Monday, June 29, 2020

The Fox and Mosquitoes

Tonight, I had a power outage in my area, due to an accident close to Yonge and Steeles. I experienced a bit of a irritation, to feel that my pattern of the evening was slightly disrupted, but at the same time, things weren't going well as I had planned anyway. I was having difficulties updating my online ethics protocol for my thesis project---so when this happened, it was like the universe telling me to stop trying to fix it and get out of the house. Where that took me was, first, to the place where I might find fuel for my computer and for my belly: namely, the local Starbucks, which happened to close just as I arrived there. My second option was to simply feed the mosquitoes and go to Lilian Park. I had no choice but the latter.
  On the way to the park, I stumbled upon an unexpected friend: a red fox! And I must admit, I have not seen any such animal casually prancing around the park, the way I had done this time. While I felt bad for the fox, I didn't feel bad for the swarm of mosquitoes around me, who seemed to have a field day feeding on my skin and blood. They did this while I tried to figure out the ethics protocol issue using the data on my cellphone. It was then that I discovered that I was able to do revisions through my cellphone.
   When I arrived home, the power had been restored. I wonder, would the same be said for the hungry fox, who seemed powerless against the humans outside who were trying to take selfies with it? I appreciate that I have a home to return to, but the fox didn't seem quite at home, at least not as much as the mosquitoes and flies were.
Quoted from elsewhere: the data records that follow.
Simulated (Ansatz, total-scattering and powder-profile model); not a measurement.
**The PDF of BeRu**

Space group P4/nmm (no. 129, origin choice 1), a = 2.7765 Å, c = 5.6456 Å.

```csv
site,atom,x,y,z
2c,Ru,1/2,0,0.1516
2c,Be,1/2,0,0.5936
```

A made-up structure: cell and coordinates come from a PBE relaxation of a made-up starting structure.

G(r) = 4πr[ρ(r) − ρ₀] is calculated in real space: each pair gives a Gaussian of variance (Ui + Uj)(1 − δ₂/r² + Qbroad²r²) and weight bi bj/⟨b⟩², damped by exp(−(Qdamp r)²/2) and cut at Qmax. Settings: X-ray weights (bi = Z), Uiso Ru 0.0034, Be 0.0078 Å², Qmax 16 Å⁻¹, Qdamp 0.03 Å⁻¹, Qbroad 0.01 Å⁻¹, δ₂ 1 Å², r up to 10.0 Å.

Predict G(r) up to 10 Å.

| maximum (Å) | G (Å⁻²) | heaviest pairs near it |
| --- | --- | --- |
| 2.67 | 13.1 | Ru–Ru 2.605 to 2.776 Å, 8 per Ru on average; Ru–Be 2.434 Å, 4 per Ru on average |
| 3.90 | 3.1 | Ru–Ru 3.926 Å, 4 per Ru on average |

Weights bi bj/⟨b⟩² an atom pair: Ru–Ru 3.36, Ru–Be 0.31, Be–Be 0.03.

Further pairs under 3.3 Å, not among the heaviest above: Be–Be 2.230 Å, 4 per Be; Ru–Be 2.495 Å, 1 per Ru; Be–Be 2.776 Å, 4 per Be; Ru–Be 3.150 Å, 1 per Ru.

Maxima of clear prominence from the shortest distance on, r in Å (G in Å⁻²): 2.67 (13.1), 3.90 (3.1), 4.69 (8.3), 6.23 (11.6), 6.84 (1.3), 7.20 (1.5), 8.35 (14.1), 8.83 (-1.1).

   Life sometimes asks that I leave the familiar, and even to stand under the sky naked, without the familiar distractions of words, projects, timetables and books. Well, being naked (or lacking the familiar) always feels discomforting, but there are these reminders that many beings make their homes on the edges, and manage to survive somehow. The food they eat is adventure. I know that sounds ridiculous to say to a fox, but when I say "adventure",  I do mean the traditional meaning of "to venture", to set forth, or to initiate things that have no beginnings or endings. A fox knows that it belongs nowhere, but does someone with a brief power outage have such self-knowledge?